I'm converting a bunch of columns into dummy variables. I want to remove the original categorical variable from the dataframe. I'm struggling to figure out how to do it in sparklyr. It's straightforward in dplyr, but the dplyr functionality isn't working in sparklyr.
For example:
First create a spark dataframe:
###create dummy data to figure out how model matrix formulas work in sparklyr
v1 <- sample( LETTERS[1:4], 50000, replace=TRUE, prob=c(0.1, 0.2, 0.65, 0.05))
v2 <- sample( LETTERS[5:6], 50000, replace=TRUE, prob=c(0.7,0.3))
v3 <- sample( LETTERS[7:10], 50000, replace=TRUE, prob=c(0.3, 0.2, 0.4, 0.1))
v4 <- sample( LETTERS[11:15], 50000, replace=TRUE, prob=c(0.1, 0.1, 0.3, 0.05,.45))
v5 <- sample( LETTERS[16:17], 50000, replace=TRUE, prob=c(0.4,0.6))
v6 <- sample( LETTERS[18:21], 50000, replace=TRUE, prob=c(0.1, 0.1, 0.65, 0.15))
v7 <- sample( LETTERS[22:26], 50000, replace=TRUE, prob=c(0.1, 0.2, 0.65, 0.03,.02))
v8 <- rnorm(n=50000,mean=.5,sd=.1)
v9 <- rnorm(n=50000,mean=5,sd=3)
v10 <- rnorm(n=50000,mean=3,sd=.5)
response <- rnorm(n=50000,mean=10,sd=2)
dat <- data.frame(v1,v2,v3,v4,v5,v6,v7,v8,v9,v10,response)
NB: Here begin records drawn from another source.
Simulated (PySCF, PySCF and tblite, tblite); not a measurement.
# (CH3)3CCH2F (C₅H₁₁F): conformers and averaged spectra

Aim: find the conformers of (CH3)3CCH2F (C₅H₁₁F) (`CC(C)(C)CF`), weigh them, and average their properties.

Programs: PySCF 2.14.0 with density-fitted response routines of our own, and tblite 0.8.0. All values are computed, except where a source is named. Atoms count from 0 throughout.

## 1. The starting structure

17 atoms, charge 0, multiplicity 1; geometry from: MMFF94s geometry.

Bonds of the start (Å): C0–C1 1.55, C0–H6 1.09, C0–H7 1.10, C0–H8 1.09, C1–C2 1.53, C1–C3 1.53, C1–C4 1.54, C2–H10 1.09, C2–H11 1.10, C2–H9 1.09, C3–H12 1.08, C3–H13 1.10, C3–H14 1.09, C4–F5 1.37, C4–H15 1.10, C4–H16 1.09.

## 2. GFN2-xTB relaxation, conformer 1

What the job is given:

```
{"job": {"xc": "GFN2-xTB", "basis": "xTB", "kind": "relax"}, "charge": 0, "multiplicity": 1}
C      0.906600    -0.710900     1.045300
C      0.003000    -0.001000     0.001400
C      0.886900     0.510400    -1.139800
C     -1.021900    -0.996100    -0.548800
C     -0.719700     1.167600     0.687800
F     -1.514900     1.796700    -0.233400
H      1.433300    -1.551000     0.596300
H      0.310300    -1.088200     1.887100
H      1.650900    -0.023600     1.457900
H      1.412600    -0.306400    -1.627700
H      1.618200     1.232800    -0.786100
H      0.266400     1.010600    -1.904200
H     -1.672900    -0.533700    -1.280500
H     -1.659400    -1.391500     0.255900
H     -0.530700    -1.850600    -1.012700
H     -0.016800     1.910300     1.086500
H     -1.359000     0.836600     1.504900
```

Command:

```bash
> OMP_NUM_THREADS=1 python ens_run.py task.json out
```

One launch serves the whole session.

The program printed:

write.csv(dat,file='fake_dat.csv',row.names = FALSE)
#push "fake_dat" to the hdfs
library(dplyr)
library(sparklyr)
#configure the spark session and connect
config <- spark_config()
config$`sparklyr.shell.driver-memory` <- "2G" #change depending on the size of the data
config$`sparklyr.shell.executor-memory` <- "2G"
# sc <- spark_connect(master='local', spark_home='/usr/hdp/2.5.0.0-1245/spark',config = config)
# sc
sc <- spark_connect(master='yarn-client', spark_home='/usr/hdp/2.5.0.0-1245/spark',config = config)
sc
#can also set spark_home as '/usr/hdp/current/spark-client'
#read in the data from the hdfs
df <- spark_read_csv(sc,name='fdat',path='hdfs://pnhadoop/user/stc004/fake_dat.csv')
#create spark table
dat <- tbl(sc,'fdat')
Now create dummy variables:
for(i in 1:7){
dat <- ml_create_dummy_variables(x=dat,colnames(dat)[i], reference = NULL)
}
I could simply drop the original categorical variables using
drop.cols <- colnames(dat)[1:7]
dat1 <-
dat %>%
select(-one_of(drop.cols))
However, the data that I'm actually working with has 300 categorical variables. I need a quick way to identify which columns are character/factor. After converting those columns to dummy variables - I can then remove the original categorical variables. I've tried the following:
test <-
dat %>%
select_if(is.character)
I then get the following error:
Error: Selection with predicate currently require local sources
I've also tried:
cls <- sapply(dat, class)
cls
But I get:
> cls
src ops
[1,] "src_spark" "op_base_remote"
[2,] "src_sql" "op_base"
[3,] "src" "op"
Any ideas on how to do this?
Calling this "the best" would be a stretch but you can try something like this (purr
is used for convenience):
columns_for_type <- function(sc, name, type="StringType") {
spark_session(sc) %>%
invoke("table", name) %>%
# Get (name, type) tuples
invoke("dtypes") %>%
# Filter by type
purrr::keep(function(x) invoke(x, "_2") == type) %>%
purrr::map(function(x) invoke(x, "_1"))
}
which can be used as follows:
library(sparklyr)
library(dplyr)
sc <- spark_connect(master = "local[*]")
iris_tbl <- copy_to(sc, iris, name="iris", overwrite=TRUE)
columns_for_type(sc, "iris", "StringType")
[[1]]
[1] "Species"
columns_for_type(sc, "iris", "DoubleType")
[[1]]
[1] "Sepal_Length"
[[2]]
[1] "Sepal_Width"
[[3]]
[1] "Petal_Length"
[[4]]
[1] "Petal_Width"
The result can be passed to select_
:
iris_tbl %>% select_(.dots=columns_for_type(sc, "iris", "StringType"))
Source: query [150 x 1]
Database: spark connection master=local[8] app=sparklyr local=TRUE
Species
<chr>
1 setosa
2 setosa
3 setosa
4 setosa
5 setosa
6 setosa
7 setosa
8 setosa
9 setosa
10 setosa
# ... with 140 more rows
You could use a similar approach by taking a single row as a data.frame
:
iris_tbl %>% head(n=1) %>% as.data.frame %>% lapply(class)
but it requires an additional Spark action.